Doug Ewing, interim manager of the UW Life Sciences Greenhouse, was featured in the UW Facilities Blog for his work in repurposing the wood and bark from a treasured campus cork oak tree that had fallen after a snowstorm.
When the HUB was remodeled over a decade ago, great care was taken to preserve a cork oak tree that stood outside the building’s southwest corner. It’s rare for such a tree to grow so well in this climate, and judging by its height, it was at least 60 years old. So it was with much sadness when UW Facilities grounds crew members discovered the tree laying on its side, a victim of February’s heavy snowstorm.
While many of us think of wine stoppers, bulletin boards, flooring and perhaps sandals when we think of cork, this natural resource is relished by many other professional crafts people.

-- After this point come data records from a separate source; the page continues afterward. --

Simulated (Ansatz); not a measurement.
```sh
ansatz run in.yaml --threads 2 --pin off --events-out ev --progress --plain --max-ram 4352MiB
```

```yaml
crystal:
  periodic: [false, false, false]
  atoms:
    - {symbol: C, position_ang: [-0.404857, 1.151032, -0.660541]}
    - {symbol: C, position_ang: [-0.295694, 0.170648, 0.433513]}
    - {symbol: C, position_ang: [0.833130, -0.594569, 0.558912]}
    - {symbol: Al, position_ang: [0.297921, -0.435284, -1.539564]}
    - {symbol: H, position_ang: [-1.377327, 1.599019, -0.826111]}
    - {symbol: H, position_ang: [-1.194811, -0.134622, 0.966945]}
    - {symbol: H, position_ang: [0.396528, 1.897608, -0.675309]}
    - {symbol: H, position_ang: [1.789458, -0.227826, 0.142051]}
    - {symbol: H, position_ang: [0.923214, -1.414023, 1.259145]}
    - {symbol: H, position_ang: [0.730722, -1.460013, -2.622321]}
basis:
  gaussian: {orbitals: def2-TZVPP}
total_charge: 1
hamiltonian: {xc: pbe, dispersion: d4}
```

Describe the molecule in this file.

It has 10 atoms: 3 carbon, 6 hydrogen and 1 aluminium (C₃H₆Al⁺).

Doug Ewing is one of those people. Ewing, a horticulturalist, botanist and interim manager of the UW Life Sciences Greenhouse, will be sculpting and piecing together pieces of the fallen tree to mount on wire walls in the greenhouse. He’ll then use them to “plant” some of the UW’s orchids, ferns, air plants, succulents and other tropical species that are awaiting transfer from a temporary greenhouse facility in Redmond to the nearly-completed greenhouse in the Life Sciences Complex.
If you ever stepped foot in the old UW Botany Greenhouse before it was taken down, you’ve undoubtedly seen Ewing’s work. When the same cork oak tree outside the HUB lost some branches in a windstorm about 25 years ago, Ewing collected and used them to create plant displays.
“Doug is an artist with cork oak bark and chisels away at it to make cool things,” says Sara Shores, an urban forest specialist with UW Facilities.
Shores is referring to how Ewing uses wood and bark to display tropical plants such as orchids just as they would be seen in nature, growing on the sides of trees.
The UW’s collection of orchids includes about 2,000 species and Ewing believes it’s one of the largest and best teaching collections in the world. Many plants in the collection were grown from seed by Ewing. He says that orchids are air-rooters and as cork is porous, it’s easy for orchids to cling to the bark. They grow naturally on the trunks and branches of other trees.
“Every plant has a story and I like to tell the story when I’m holding the live, living plant in my hands while telling that story to students. It resonates more with them when they learn this way,” Ewing says. “When you can tell the story behind a plant, that’s when it becomes a powerful thing.”